The Tampa Bay Buccaneers were on a bye last week as was Chicago. But the rest of the league was in action. Here are my thoughts and opinions stemming from what we saw Week 5 while Dirk Koetter was golfing.

How excited would any franchise be to have the NFL’s all-time leading passer. There are other great quarterbacks out there, sure, but nobody has thrown a football for as many miles as Drew Brees has.

Kind of makes you go back and think about what the Chargers could have been thinking when they set the table for Brees’ eventual departure from San Diego.

Well, this is exactly what happened to me, so I googled it. What I found was a pretty good description of how everything went down from John Gennaro written for SB Nation’s Bolts From The Blue.

I’ll let you read the details at your leisure, but let’s basically summarize this by saying Brees ended up leaving San Diego and landing in New Orleans because of an end of year shoulder injury suffered because Marty Schottenheimer didn’t want to play Philip Rivers out of principle.

Then, when Brees got hurt, nobody wanted to pay him or promise him a starting job, but the Saints eventually did promise the starting job. Boom, Brees goes to the Saints, punts are blocked, onside kicks are recovered and now:

Cinderella, and it hasn’t hit midnight just yet.

Gennaro basically argues that letting Brees walk was actually a really good decision – or at least one which made sense. And he’s right.

But I have the power of hindsight, and I’m going to use it.

The bad decision made in San Diego wasn’t letting Brees go, it was drafting Rivers in the first place. Oh, wait. It was drafting Eli Manning, in the first place.

I’m not going to get crazy in-depth N-if-L style here, but if the Chargers don’t draft Manning out of spite, then they likely draft either Robert Gallery, Larry Fitzgerald or Sean Taylor. Or they trade out all together.

Players like DeAngelo Hall, Will Smith, Vince Wilfork, Steven Jackson and Ben Watson were all first round picks in 2004. Any of them could have been Chargers. And any of them could have changed the trajectory of their own careers by getting drafted by San Diego as well as Brees’.

But what about the injury? Well, there’s no guarantee the injury happens. Now, I’m not going to get into butterfly effect stuff and destiny and all of that.

I basically wrote all of this to say:

Congratulations, Drew! I’m not happy about the team you play for, but I’m truly happy to see you accomplish everything you have against the odds you’ve done them against.


NFL: Tampa Bay Buccaneers at Chicago Bears

Quinn Harris-USA TODAY Sports

Many predicted the downfall of the National Football League. No doomsday clock was set, but it was happening. The beginning of the end.

TV ratings seem kind of like stock markets. It’s a long game. Today, you may lose some pennies, but tomorrow you may gain some nickels. Just stick it out.

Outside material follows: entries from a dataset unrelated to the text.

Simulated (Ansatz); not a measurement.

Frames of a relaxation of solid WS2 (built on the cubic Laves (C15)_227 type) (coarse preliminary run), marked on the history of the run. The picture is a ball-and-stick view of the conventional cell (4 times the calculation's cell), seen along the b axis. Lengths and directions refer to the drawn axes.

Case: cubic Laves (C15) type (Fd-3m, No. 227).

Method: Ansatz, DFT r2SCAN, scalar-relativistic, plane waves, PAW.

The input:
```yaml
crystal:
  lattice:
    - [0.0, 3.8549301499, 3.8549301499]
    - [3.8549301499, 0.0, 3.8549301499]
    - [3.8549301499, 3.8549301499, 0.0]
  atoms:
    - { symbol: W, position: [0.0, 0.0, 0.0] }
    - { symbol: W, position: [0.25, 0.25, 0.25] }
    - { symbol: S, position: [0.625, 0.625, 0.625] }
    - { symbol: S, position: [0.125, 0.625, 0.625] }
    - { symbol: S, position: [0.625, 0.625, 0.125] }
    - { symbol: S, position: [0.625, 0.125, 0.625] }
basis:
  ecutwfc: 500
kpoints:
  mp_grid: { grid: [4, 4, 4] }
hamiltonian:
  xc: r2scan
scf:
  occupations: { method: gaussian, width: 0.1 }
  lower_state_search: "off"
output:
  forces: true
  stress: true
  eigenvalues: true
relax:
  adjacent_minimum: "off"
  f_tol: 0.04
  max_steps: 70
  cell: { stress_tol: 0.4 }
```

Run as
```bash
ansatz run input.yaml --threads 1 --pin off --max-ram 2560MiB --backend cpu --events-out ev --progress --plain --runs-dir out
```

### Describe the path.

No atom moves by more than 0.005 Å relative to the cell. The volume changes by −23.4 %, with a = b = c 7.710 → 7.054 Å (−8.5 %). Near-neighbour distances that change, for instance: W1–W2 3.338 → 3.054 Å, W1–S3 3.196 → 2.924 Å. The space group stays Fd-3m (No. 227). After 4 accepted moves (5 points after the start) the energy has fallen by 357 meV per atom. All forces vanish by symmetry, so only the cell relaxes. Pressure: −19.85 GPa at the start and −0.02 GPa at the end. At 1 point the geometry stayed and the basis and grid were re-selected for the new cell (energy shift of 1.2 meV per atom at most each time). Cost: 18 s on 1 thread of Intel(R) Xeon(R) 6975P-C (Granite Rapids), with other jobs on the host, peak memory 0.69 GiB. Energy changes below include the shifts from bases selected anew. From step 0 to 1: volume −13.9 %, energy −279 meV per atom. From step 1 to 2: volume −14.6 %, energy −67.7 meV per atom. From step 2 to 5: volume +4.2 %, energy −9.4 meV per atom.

Well, according to the Wall Street Journal, the league’s viewership is actually climbing for the first time in three seasons.

Why? Well, in part by the same rule which has had most of the fans watching up in arms for weeks now.

For the last two weeks we’ve seen a shift in the way officials call the new roughing the passer penalty, and for good reason. If anything was threatening the legitimacy of the league, it was that.

Apparently though, it will not do what CTE, domestic violence and social injustice before it couldn’t do, and that’s kill the league.

As the article mentions, young faces like Patrick Mahomes are lighting up the score boards while team strife like those being experienced with the Pittsburgh Steelers are giving some new teams opportunities they haven’t had in a little while.

The resurgence of the Cleveland Browns – sort of – can’t hurt either.

Bottom line, the NFL is fine, for now. We’ll have to wait and see what the next controversy does though.


NFL: Philadelphia Eagles at Tampa Bay Buccaneers

Kim Klement-USA TODAY Sports

I’m sure you’ve heard by now, but the Tampa Bay Buccaneers have made Ali Marpet a very well paid man.

If you ask me, Marpet deserves to be paid higher up the chain. But you didn’t, and neither did the Bucs. Which is fine.

Since joining the Tampa Bay Buccaneers Marpet has played three different positions, and has showed Pro Bowl potential in all three.

If you could build a team of guys with Marpet’s ability to learn and re-learn, and rise above his challenges, you’d win a lot of rings and trophies.

When I saw the news break across my phone screen, I literally let out a celebratory cheer. Not only is he critical to any kind of continued success the Bucs hope to have, he just seems like the kind of guy you want to be around and want on your team.

Hawaiian shirts and tacos, folks. Those are the keys to a happy life.